I received a copy of this book from the publisher in exchange for an honest review
View on Amazon
“Together, we’ll survive this. Together, we’ll be strong enough to face whatever comes our way. This is where it ends.”
This Is Where It Ends tackles the controversial topic of high school shootings, an all-too-frequent phenomenon which has gained plenty of media coverage in the last few years. The story’s shooter begins his rampage at 10.05am and the book spans the harrowing hour which shapes the students of fictional school Opportunity High forever. It’s a bold move for a debut, and the fast-paced timespan makes for a tense, compulsive read.
The story is told from four different perspectives; all students at the school, all connected in some way to the perpetrator. Two of the narrators – Autumn and Sylvia – are locked inside the school auditorium where the events take place, which the others – Claire and Tomas – are outside, doing their best to help.
The author has a passion for diversity in fiction and it shines through in her characters; two of the main characters are Hispanic, two are in a same sex relationship and one is Muslim. She also touches on illnesses such as Lupus amongst the more minor characters. For the diversity, she has to be applauded, but unfortunately I did feel the characters were a tad underdeveloped. This may have more to do with the fact that the book spans a very short timeframe and is under 300 pages than the author’s writing – there’s only so much you can fit into that space, especially with a mass murder going on.
I can’t help thinking that the characters’ proximity to the perpetrator detracted a little from the book’s potential; I would have loved an objective, outsider’s view of the shooting – how the community or the police were reacting, for example. Instead, it feels at times that the attack itself is more used as a tool to explore the main characters’ relationships with one another, to heighten tension and force emotions and secrets to the surface which may have otherwise remained hidden.

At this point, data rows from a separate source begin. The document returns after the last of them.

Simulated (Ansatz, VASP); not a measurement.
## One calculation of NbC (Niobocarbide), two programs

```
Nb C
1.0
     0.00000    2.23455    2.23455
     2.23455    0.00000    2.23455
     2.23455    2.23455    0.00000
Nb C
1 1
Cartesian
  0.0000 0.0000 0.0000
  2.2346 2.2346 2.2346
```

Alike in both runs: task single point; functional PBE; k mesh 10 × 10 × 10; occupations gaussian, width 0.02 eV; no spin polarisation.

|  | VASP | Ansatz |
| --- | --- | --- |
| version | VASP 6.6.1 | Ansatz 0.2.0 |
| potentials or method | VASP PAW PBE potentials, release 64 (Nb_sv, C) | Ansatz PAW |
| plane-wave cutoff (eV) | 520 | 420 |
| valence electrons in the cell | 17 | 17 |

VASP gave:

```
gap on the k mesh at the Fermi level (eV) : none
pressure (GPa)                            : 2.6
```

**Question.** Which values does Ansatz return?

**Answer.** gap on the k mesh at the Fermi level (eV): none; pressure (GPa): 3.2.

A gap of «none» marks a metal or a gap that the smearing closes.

That having been said, there is plenty of tension packed into this short book; the author does not shy away from the cold, hard facts of the event. There were times when I didn’t want to read on due to the sheer brutality and other points where I couldn’t put the book down. There’s great writing too – it’s a strong debut, and Nijkamp holds her own against other YA authors, I just feel the topical subject and myriad of subplots may have been just a little too ambitious.
I’m a little bit torn with this one. I enjoyed it, but I just feel it could have been so much more. If you’re looking for an edgy, gripping YA contemporary read then this is for you – if you’re looking for an in-depth look at school shootings, the psychology behind them and the impact on the community, I’d look elsewhere.